Saturday, August 15, 2015

Sakurajima Coughing

I may not have mentioned it recently, but there's a live volcano about 2 miles from my apartment. The mountain itself has a different name, but the island it's on is called Sakura-jima (cherry blossom island). It's had 4-5 really major eruptions in it's long history, with one in the 1700's, and the most recent in 1914. The last eruption spewed out so much lava that it filled a valley at least 8 feet deep, and created a land bridge on the east side connecting the island to the Kyushu peninsula. The main cone faces east, away from Kagoshima city, and I expect that if there is another big eruption, the blast will be away from us.
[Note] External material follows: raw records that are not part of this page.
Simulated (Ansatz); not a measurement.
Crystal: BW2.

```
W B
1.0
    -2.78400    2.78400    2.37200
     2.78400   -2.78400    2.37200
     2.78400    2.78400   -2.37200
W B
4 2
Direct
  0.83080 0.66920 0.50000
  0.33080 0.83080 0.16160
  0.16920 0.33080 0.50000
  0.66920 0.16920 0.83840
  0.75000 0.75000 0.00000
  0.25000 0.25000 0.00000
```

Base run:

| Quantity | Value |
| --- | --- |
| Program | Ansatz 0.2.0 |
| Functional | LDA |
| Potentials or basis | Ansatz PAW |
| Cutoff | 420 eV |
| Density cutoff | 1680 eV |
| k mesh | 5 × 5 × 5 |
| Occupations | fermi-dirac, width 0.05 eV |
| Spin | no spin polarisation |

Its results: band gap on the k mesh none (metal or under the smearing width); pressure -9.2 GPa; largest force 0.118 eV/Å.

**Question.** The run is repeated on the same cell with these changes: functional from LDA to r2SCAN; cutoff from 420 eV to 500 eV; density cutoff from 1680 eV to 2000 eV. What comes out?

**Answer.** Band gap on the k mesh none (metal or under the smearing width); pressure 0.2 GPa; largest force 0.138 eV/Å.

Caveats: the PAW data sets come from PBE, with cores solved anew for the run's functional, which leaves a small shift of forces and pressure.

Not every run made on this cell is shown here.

Yesterday, Sakurajima coughed. I felt a small amount of shaking in the apartment at about 2 PM, which apparently was about when the plume shot up from the volcano. At the time I thought it was just another small earthquake, which is pretty normal for this region. But then the radio started going crazy with announcements that the national weather agency was elevating the eruption warning level to 4. All ferry service between Kagoshima and Sakurajima was being suspended until further notice; air traffic from the airport in Kirishima was being diverted and the bullet train wouldn't be running from the main Chuo train station. Inhabitants on the island were also being urged to evacuate.

Sakurajima chuffed a bit back when I was making my time-lapse video in June, but has been mostly quiet since then. However, there have been several surprise eruptions at other volcanoes around Japan in the last year, including Ondake, which killed 57 hikers back on Sept. 27., 2014. Mount Shindake, which is in Kagoshima Prefecture, on an island about 1-2 hours south by ferry, erupted hard enough on May 27, 2015, that all of the islanders were evacuated and after 1 month still hadn't been allowed to return home. So, there's a kind of hyper-awareness of volcanoes right now, and the fact that the Satsuma-Sendai reactor, which is currently being restarted, is only 35 miles from Kagoshima City is making people even jumpier.

I haven't seen any news on Yahoo this time (the June eruption got mentioned because someone got good photos of it for the media), although a quick google search turns up articles on ABC news and the Manila Times about the elevated warning level. The local radio station kept interrupting the normal program broadcasts every 30 minutes to repeat the same announcements, yesterday. I haven't turned it on this morning so I don't know if anything's changed with that. There are 5-6 webcams that are aimed at the island on the internet, and every single one of them was jammed up yesterday when I tried to look at them (I can't see the volcano from my apartment because there's other buildings in the way). Most of the webcams were showing 90+ users connected, although one had 563. None of them were letting me see the feed, so I couldn't look at the volcano right away. I did go out shopping at 4 PM, 2 hours after the eruption, but the sky was so heavily overcast that the entire top of the volcano was covered in clouds (clouds, not ash), and I still couldn't see the extent of the plume.

This morning, all three English Japanese newspapers had articles on the warning upgrade, but no photos. The Asahi Shimbun ran an archive photo from the June event, when the sky was clear, but apparently there was just no way to see the volcano through the clouds yesterday to get any kind of picture this time.

Neither Ondake nor Shindake have erupted again after their big events, and I doubt Sakurajima is going to be a threat here, either. But, it's gotten people jumpy, and there's no word on when ferry service to the island is going to be restored. I also doubt this is going to affect the Satsuma-Sendai reactor restart.